What is money?
Money is a technology that has been as essential to the development of civilization as the wheel itself. Money is any good that is widely accepted as a medium of exchange during the transaction of goods and services. It facilitates commerce by serving as a ledger which keeps track of how much we owe one another. Without money, commerce would be hindered, as we would be limited to transacting directly in exchange for other goods and services (otherwise known as a barter system).
Barter systems create limitations on the rate of exchange because physical commodities are often not easy to sell, and it can be difficult to find a vendor with an item you are looking for who is also willing to trade it for the item you have. If a merchant accepts goats as a medium of exchange, for example, they would need to first find takers for the goats before they could exchange for other goods and services.

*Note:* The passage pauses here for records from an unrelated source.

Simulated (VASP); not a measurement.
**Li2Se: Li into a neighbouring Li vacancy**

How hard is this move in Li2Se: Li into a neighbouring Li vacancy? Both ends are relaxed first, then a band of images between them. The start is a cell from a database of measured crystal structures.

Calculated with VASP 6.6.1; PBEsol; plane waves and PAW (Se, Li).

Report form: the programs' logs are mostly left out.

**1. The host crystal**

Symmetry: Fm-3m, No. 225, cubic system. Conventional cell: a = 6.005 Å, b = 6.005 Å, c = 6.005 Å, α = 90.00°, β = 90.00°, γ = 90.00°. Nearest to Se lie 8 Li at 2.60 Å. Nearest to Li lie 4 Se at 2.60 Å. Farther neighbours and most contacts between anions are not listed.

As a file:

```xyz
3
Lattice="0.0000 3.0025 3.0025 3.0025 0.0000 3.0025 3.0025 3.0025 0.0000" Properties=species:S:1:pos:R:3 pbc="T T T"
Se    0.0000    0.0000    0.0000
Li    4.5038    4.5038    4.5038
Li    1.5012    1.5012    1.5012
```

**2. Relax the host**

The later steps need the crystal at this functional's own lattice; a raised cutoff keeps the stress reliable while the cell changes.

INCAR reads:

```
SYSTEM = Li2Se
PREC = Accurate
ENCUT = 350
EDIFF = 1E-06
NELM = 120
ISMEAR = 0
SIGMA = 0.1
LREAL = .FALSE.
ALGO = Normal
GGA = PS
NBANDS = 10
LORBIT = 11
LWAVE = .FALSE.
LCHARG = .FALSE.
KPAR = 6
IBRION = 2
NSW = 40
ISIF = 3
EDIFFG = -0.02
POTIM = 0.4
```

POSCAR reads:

The goats have value, but their subjective value for other participants across the marketplace may not be apparent. Therefore the merchants must first sell the goats to acquire something that will be more widely accepted in their supply chain. Creating a modern economy required the inclusion of a monetary system, and it’s easy to see why money became a pillar of society.
Let’s take a look at how money has evolved throughout the ages.
What is the history of money?
Valuable sources of clothing, food and tools, cattle and other livestock were first utilized as money during the time period between 6000-9000 B.C. Their high degree of utility ensured that there would always be a liquid market for cattle that were accepted in exchange for goods and services.
Cowrie shells were introduced around 1200 B.C. in China. They were derived from commonly available shallow water mollusks that are native to the Indian and Pacific Oceans. The usage of cowrie shells has been documented in Africa as recently as the mid-20th century.
The first metal coins were introduced between 1000 and 500 B.C. Originally bronze and copper, the primitive coins from China were the precursor to round metal coins. As coin technology spread around the world to Greek civilization, for example, coins were improved with stamps of leaders or gods for authenticity purposes, and even forged from gold and silver which increased their inherent value.
Paper money was also created in China, around the year 806. This original system of paper money survived for approximately 6 centuries until 1455, after which it disappeared from the Chinese populace for several hundred years. During its reign, the money supply increased so rapidly that paper note value declined and inflation soared. Paper banknotes were not popularized again until the late-17th century in Europe.
The Gold Standard was implemented in England during the year 1816. Prior to its inception, banknotes were issued but were not backed by gold. In 1900, the United States passed the Gold Standard Act which established a central bank and allowed for dollars to be redeemed for gold at a fixed price. However, in August 15, 1971, the Gold Standard was abolished.
This meant that the Federal Reserve monetary policy was no longer limited by the quantity of gold in their reserves. Theoretically, they could begin printing as much paper currency as they pleased.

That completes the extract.